Polls at this point in the presidential race do not mean a thing. That is, of course, except when they do. The latest Quinnipiac University poll of three swing states – Virginia, Iowa, and Colorado – is one such poll. In all three states, the poll shows that Clinton’s favorability ratings have plummeted, voters no longer trust her, and, against three of the GOP’s top-tier candidates, she is losing. No, polls at this stage of the race are not predictive, but they do set expectations and they focus the minds of the donor class who don’t want to throw good money after bad. If this survey is a portent of things to come, it foreshadows a general election campaign that will make the president’s brutal, no-holds-barred 2012 reelection effort appear the height of cordiality by comparison. 

It’s not the head-to-head matchups in Quinnipiac’s latest survey that should trouble Democrats – it’s the rapid deterioration of Clinton’s image among voters. Even in the state that proved definitively for the left that demography is destiny, Virginia, majorities have an unfavorable opinion of Hillary Clinton. Substantial majorities told pollsters they do not trust the prohibitive Democratic presidential nominee. But the worst numbers, the one that is surely prompting bouts of hushed panic among Democratic operatives, were the responses generated when voters were asked if Clinton “cares about the needs and problems of people like you.” Among swing-state voters in Iowa, Virginia, and Colorado, solid majorities believed that Clinton did not care about them. By contrast, the 2012 exit polls revealed that Mitt Romney beat Barack Obama on every issue with the exception of the intangible matter of caring more about the little guy. Obama beat Romney on that issue by an astounding 63-point margin, and he rode that perceived empathy all the way into another four-year term in the White House.

Hillary Clinton has been a prominent figure in American politics for a quarter-century. She is already, perhaps unalterably, defined in the minds of voters. The Republican candidates, meanwhile, are not. Cook Political Report’s Amy Walter observed that Clinton and her fellow Democrats would do all within their power over the course of the nearly yearlong presidential campaign to define the nominee in negative terms. The natural headwinds confronting Democrats in their effort to secure a third consecutive term in the White House will ensure that the process of “defining” the GOP nominee is a pitiless one. But those natural headwinds are compounded by the fact that Hillary Clinton is not the political talent that Obama was.
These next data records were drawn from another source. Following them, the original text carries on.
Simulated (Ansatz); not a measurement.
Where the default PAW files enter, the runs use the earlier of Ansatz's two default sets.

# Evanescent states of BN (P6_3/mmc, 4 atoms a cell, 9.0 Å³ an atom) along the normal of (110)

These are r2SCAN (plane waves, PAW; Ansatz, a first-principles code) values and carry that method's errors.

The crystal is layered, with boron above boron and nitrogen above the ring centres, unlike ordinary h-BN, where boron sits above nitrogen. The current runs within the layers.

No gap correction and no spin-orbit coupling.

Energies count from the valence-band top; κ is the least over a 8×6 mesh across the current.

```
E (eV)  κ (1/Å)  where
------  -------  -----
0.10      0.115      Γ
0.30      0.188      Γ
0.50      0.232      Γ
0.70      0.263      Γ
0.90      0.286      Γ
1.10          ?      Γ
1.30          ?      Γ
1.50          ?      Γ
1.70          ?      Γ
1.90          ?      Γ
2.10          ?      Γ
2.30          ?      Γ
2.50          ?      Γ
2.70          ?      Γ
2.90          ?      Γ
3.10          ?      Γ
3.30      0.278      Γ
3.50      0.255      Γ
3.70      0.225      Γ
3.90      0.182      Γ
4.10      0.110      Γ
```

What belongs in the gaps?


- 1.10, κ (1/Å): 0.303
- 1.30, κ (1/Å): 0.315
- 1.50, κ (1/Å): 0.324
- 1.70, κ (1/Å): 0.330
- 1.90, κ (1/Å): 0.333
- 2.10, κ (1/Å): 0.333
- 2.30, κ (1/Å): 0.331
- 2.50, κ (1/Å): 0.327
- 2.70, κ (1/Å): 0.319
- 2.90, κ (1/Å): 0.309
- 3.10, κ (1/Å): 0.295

It’s a bit trite, but it’s worth considering the substantial “coolness” deficit that Democrats are about to face. After almost eight years of branding itself as a vibrant, youthful institution whose leader was as apt to be seen in the Oval Office as he was on the set of a late-night comedy program, Democrats are about to hemorrhage some of that accumulated hipness. The tortured effort by some young progressives in the media to craft a trendy brand around the octogenarian Supreme Court Justice Ruth Bader Ginsburg exposes the terrifying shallowness of the left’s bench of fashionable political figures. Democrats who watched a recent video released by Hillary Clinton, in which the candidate hawked her campaign’s branded “chillery” beer cozy and declared that she was “just chilling” herself, must have cringed; an android in a Philip K. Dick novel struggling to mimic human emotion could display more charisma and sincerity. Like the 82-year-old “Notorious R.B.G.,” Clinton will require a transparently fabricated campaign to be perceived as current and something that appeals to a younger generation. Among Democrats with ample national name recognition, only Joe Biden effortlessly projects the kind of approachability and nonchalance that drew young voters to Barack Obama, and he is not in the race. Yet.

If Clinton sacrifices even a modest amount of support among young voters, that must be made up on other fronts. The demographic perhaps most amenable to Clinton’s overtures are women, and the former secretary of state has already ramped up the gender-centric attacks on her adversaries. Speaking to a group of Kentucky voters, Senate Majority Leader Mitch McConnell recently observed that Clinton pitch relies extensively on the candidate’s gender and has focused conspicuously on women’s issues. “You may recall my election last year,” McConnell said of his vanquished opponent, Secretary of State Alison Lundergan Grimes, “the gender card alone is not enough.” Clinton’s team responded by playing the gender card with even more reckless abandon.

“There is a gender card being played in this campaign,” Clinton wrote on Facebook. “It’s played every time Republicans vote against giving women equal pay, deny families access to affordable child care or family leave, refuse to let women make decisions about their health or have access to free contraception.” Her team followed up with a web-based advertisement featuring McConnell’s remarks and scolding several members of the GOP’s 2016 field for supporting measures Clinton’s campaign dubbed “anti-women.”

The other pillar of Barack Obama’s coalition that Clinton must ensure remains intact if she is to win in 2016 are the minority voters who turned out in substantial numbers to ensure the nation’s first African-American president won two terms in the White House. The time will come when the Clinton campaign must turn the Hispanic community against the Republican nominee – a substantial task if the GOP nominates Jeb Bush or Marco Rubio – but, for now, the former secretary of state is focused on her support among African-American Democrats.

In June, Clinton called voter identification laws and efforts to curtail early voting to within two weeks of Election Day “a sweeping effort to disempower and disenfranchise people of color, poor people and young people from one end of our country to the other.” She went further by contending that Scott Walker, Jeb Bush, and Rick Perry were “deliberately trying to stop” black voters from exercising the franchise. “Note the language here,” Fox News analyst Chris Stirewalt observed. “It’s not a misguided effort with an unfortunate result, it is a deliberate effort to prevent minorities from voting. That’s not just racist, that’s evil.”

This is a theme that you can expect the likely Democratic nominee to pound repeatedly over the course of her campaign in the uphill effort to ensure African-American turnout in 2016 matches the rates set in 2008 and 2012.

The stakes are high in 2016 – more so for Democrats than they were in 2012, when Barack Obama’s allies went so far as to accuse Mitt Romney of complicity in negligent homicide. We may come to look back on that campaign as an epoch of civility. If the GOP nominates a competent candidate, and they have a variety from which to choose, Hillary Clinton and her allies will have to scorch the earth in order to win. The torches are already lit.